People today understand this - in kind of a twisted way - the authority - reputation - of God’s name. At an early age. They learn it from their parents - other kids - relatives. God’s name is powerful. That’s why it gets used in conversation so much. “God this and God that.” “Jesus H. this and Jesus H. that.” Giving emphasis to what were saying, “I swear to God.” Or as an exclamation: “Oh my God.”

Its like identity theft. Those commercials where some senior lady is talking in a deep male voice racking up huge bills on some guy’s credit card. Have you seen those?

Consciously or subconsciously we use God’s name to invoke God’s authority - His reputation and character - to cover our own inadequacies - to make what we’re saying more seem powerful - more deserving of respect.

The people Jesus is talking to understood that the vows which invoked God’s holy name - they were bound by. They had to fulfill - otherwise they were misusing the name of the holy God - breaking the third commandment.

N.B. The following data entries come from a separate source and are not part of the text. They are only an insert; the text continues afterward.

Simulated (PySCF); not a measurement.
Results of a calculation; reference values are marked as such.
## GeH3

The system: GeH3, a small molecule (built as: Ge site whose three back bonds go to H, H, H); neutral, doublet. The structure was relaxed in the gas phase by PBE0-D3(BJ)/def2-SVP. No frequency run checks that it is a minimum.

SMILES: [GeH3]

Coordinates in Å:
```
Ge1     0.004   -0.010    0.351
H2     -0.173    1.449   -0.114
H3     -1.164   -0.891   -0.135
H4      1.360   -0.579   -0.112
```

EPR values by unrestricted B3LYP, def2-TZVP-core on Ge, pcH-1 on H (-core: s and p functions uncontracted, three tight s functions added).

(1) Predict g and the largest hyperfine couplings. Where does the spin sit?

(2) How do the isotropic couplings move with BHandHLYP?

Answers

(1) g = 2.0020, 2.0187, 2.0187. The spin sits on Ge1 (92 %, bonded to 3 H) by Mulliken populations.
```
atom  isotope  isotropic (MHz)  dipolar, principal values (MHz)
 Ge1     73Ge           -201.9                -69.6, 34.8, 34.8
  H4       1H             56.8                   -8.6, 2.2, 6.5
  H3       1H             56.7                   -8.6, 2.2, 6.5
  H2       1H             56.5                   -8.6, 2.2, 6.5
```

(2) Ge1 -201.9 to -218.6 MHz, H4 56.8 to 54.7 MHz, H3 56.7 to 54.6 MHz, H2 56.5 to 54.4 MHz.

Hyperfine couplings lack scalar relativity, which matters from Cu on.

So what the people did to get around this - deception - what Jesus is talking about here in verses 34 and 35 - was that they would swear by everything else - heaven - earth - Jerusalem. “By heaven if you give me your three chickens today next week I give you my goat.” “As sure as Jerusalem is there I promise to come and fix your ox cart.”

All of which was non-binding - deception - lies - because of course they hadn’t used God’s name. So they were off the hook.

That may seem a little silly. But think about that for today.

The endless fine print in contracts today is a sad reminder that people do not trust each other. That one’s oath - one’s promise - is non-binding unless bound by reams of iron clad fine print legalese - which any lawyer - paid enough - can shred.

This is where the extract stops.